This looks very nice!
There's 2 things that immediately popped up, but I think both are covered. Also please excuse the unstructured mess that follows :)
- Allow ranged requests (with an offset and size), this is mentioned in the docs but probably not yet in the fetch_attr struct, one question there would be how such a byte range would be represented in the IndexedDB cache and the local file system. I guess a byte-range downloaded from the HTTP server would also only update a byte-range in the local version of the file?
The main problems and technical challenges we are seeing in our games all revolve around cache-control and CDNs. On one hand we need 'content version ids', all the expiration-time based caching mechanisms are are fairly useless to us, because a specific game-version (client and server versions) expects data files exactly matching a specific version.
What we usually do for content-versioning is this:
- set the cache-control max-age to some time far in the future, so that all expiration-time-based cache heuristics are (hopefully) disabled
- have some sort of version id for each data file (usually a content hash or a simple version number), and add this to the URL somehow, one way is to add the version id as an URL parameter (e.g. ?id=xxx), or make the version id part of the file name
We are using a MD5-hash of the file content as version-id (hence content-id), another option would be an incremental version number string, or the ETag provided by the web server.
- the content-id could be used as ETag to let the web server know about the file version the client already has (however, I haven't worked with ETags yet, but plan to look into this, so my understanding may be wrong)

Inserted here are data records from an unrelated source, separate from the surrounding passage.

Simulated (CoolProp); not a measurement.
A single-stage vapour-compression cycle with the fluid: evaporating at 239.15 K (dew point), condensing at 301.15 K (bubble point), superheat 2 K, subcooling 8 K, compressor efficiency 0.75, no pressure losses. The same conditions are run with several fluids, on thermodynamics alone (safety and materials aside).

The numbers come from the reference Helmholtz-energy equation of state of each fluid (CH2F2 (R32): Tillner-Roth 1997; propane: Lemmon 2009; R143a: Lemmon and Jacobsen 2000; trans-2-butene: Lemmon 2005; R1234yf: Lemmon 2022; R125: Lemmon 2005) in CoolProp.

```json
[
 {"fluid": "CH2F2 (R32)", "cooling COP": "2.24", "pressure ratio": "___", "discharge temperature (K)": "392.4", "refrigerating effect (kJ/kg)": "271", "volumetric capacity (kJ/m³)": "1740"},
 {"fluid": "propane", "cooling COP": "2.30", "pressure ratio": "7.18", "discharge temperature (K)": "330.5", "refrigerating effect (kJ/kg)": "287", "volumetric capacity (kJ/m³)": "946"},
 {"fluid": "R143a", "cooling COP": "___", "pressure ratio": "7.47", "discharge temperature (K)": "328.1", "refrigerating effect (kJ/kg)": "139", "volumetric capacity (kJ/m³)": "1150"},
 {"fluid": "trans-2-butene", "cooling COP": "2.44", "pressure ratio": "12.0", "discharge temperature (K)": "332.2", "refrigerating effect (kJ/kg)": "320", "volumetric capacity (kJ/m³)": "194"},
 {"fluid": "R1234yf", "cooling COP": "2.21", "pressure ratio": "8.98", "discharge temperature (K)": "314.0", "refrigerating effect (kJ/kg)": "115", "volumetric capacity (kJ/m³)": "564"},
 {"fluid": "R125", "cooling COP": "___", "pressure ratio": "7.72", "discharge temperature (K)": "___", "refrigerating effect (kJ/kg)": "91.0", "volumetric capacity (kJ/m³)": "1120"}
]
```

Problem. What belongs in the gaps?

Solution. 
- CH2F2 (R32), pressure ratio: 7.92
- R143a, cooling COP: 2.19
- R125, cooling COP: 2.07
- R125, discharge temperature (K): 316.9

- the content-id should be associated with the file content that's already in the IndexedDB or even in memory-filesystem (the memory-filesystem would then also act as some sort of 1st-level-cache), it would be cool to query the IndexedDB backing store by filename *and* content-id (basically do you already have *this* file with *this* specific version)
In general we use our MD5-hash content-id for all sorts of things in our own HTTP filesystem that we have layered on top of HTTP requests:
- replace all expiration-time based cache-control things with explicit versioning via content-id (we add the content-id as an URL parameter, so that the same file with 2 different content-id's appear as different 'things' to any caching layer (e.g. CDNs)
- use the content-id in our own local cache implementation to decide whether the client already has the right version in the local cache, in this case we don't need to do an HTTP request at all
- when a file is downloaded or loaded from cache, compute the actual MD5 hash and compare it to the expected hash to check whether the download or cache content is corrupted (or more likely has been tampered with)
Here's a couple (not really thought-through) ideas how such a content-id could be integrated with the fetch API:
- add a general 'ETag' behaviour flag in the fetch_attr_t flags field, in this case, the ETag coming from the HTTP response would be used as content-id from here on, otherwise, a custom content-id string can be provided through a new 'const char*' in the fetch_attr_t struct
- the content-id value should always be available / associated-with the actual data, for instance when the data is stored in the IndexedDB, the content-id should be stored with it, or the content-id should be available to user-callbacks (e.g. in the emscripten_fetch_t struct)
Provide a small set of 'fetch_cache' functions to query the IndexedDB (and in-memory-filesystem?), for instance (omitting the emscripten_ here):
fetch_cache_exists("name", "content-id"): check if an entry in the cache with matching content-id exists, if it exists, I don't need to do an HTTP request to retrieve it, content-id could be optional in this case just the items existance is checked
fetch_cache_get_contentid("name"): if the item exists in the local cache, get its content id
fetch_cache_invalidate("name", "content-id"): invalidate/delete an item in the caching layer, again, if content-id is not provided, only the name is checked
Ok, so that's about content-ids, what follows now is a brain dump about a way to load data from web servers, but without having implemented that yet:
There's currently 2 popular ways to load data from web servers in games:
1) as asset bundles: advantage is better compressibility, much less protocol overhead during download (HTTP request/response header overhead), much more efficient storage on local device, disadvantage: if one byte in a bundle changes, it must be completely redownloaded, and bundles usually need to be downloaded before a game or level is started, they are not useful for granular on-demand-streaming
2) as unique files: advantages are: much less overhead when files are streamed on demand during game play, if a specific texture is needed at one point during gaming, only that texture is downloaded, not the whole bundle containing that texture, same with versioning, if one specific file has been updated in a new game version, only that one file needs to be downloaded, disadvantage: much higher protocol-overhead, at least with HTTP (much better with HTTP2), usually less compressibility, and less efficient local storage
What I would *like* to try out at some point is some sort of block-based on-demand-paging all the way from the web server to the local cache (or even to the in-memory representation). HTTP downloads would work as range-based HTTP requests on blocks, or consecutive ranges of blocks, and the job of the 'HTTP filesystem' would be to gradually bring the local mirror of the 'page file' to the same state as the remote mirror, and only update blocks that are out-of-date.
However I would first try this on a native platform where I would have direct filesystem access. I'm not sure if this idea collides with a browser's own cache implementation.
Generally I think emscripten's fetch API should remain as general-purpose as possible, without any of those ideas 'baked in', but it should enable the implementation of such ideas. I think associating a content-id with a data item is still within the area of being 'general purpose' as long as no assumptions are made, what the content-id actually is.
Ok, that's all I can think of so far, apologies for the unstructured brain dump :)
Cheers,
-Floh.